Archive for January, 2009

Do tests depreciate?

Tuesday, January 20th, 2009

Every test can be analyzed in terms of its costs and values.

The costs of a test are mainly measured in time values such as the time it took to write the test or the time it takes to run the test.   Hardware cost factors such as special requirements for simulation memory or emulation hardware may be important.  Another measure of the cost of a test is the cost to check the test result in the event that automatic checking is not being performed.

A test’s value can be looked at many ways as well.  If writing or running a test makes engineers think differently, then that has value.  However, the most important value of a test is if it finds bugs.

In a recent conversation at DVClub, the topic turned to the time-value of  tests.  Our host pointed out that the value of a test does not stay constant over time.  Each test goes through a prime of life where it finds most of its bugs.  After those bugs are understood and addressed, that test begins depreciating.

Some tests lose their value in more drastic ways.  When tests are specific to old versions of the design or when they require configuration sequences that are no longer supported, they immediately lose all of their bug-finding value.

Regression testing is an important function to insure that new bugs are not introduced.  As a result, many tests always retain some minimal value.  However, a test that has never found a bug after 1000 executions is not likely to find one in a stable design.

What everyone seemed to agree on is that the natural depreciation of tests over time requires  dynamic test list management to stay on top of which tests should be run most often.  Some of the big micro-processor companies are at the forefront of managing verification resources to maximize the productivity and minimize the cost of their compute infrastructure.  This is partlly due to the fact that their design point has many common components year after year, so they have many product cycles to improve their environment.

With the DV Notebook, this kind of corporate environment is not required to analyze and manage the time-value of tests.

When the boss says he has great news…

Friday, January 2nd, 2009

I’ve got great news.  We’ve gotten approval for $100,000 to grow the cpu farm and buy more simulation licenses.  I think that we should be able to pull the schedule in by at least a month with this.

- Boss

We’ve all been in a similar discussion.  Management is looking for any way to increase productivity.  Random testing seems to create higher confidence with more instances of the same test .  The problem is, sometimes growing the number of simulations by 10x grows the debug effort too.

This particular case aside, each generation of ASIC requires more and more verification.  Each project therefore needs to run more simulations per day than the project before.  So, how can we scale up CPU usage year after year?  In short, the answer is organization.
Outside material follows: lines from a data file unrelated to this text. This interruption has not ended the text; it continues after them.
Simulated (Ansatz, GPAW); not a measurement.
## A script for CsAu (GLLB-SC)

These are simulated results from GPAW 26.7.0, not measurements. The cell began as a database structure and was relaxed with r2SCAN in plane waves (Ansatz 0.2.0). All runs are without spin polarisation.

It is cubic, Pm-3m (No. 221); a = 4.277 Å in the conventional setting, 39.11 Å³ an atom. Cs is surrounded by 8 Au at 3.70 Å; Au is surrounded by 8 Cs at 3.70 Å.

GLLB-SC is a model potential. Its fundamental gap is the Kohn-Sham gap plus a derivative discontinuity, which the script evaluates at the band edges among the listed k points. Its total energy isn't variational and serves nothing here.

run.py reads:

Several companies in the Boston area employ SQL-based regression management tools to filter, sort, and organize testing lists and results.  The effect is CPU farms with hundreds or even thousands of CPUs running simulations.  A relatively small team can efficiently utilize these CPUs without wasting too many cycles on repeat errors or useless re-runs.

When tests fail, not all of them need to be debugged.  Some failures are debugged, others are stored in the database for re-run following the fix of bugs that are already filed.  One project that we know of required that every failing test and seed be re-run wihout failure as a pre-condition for tape-out.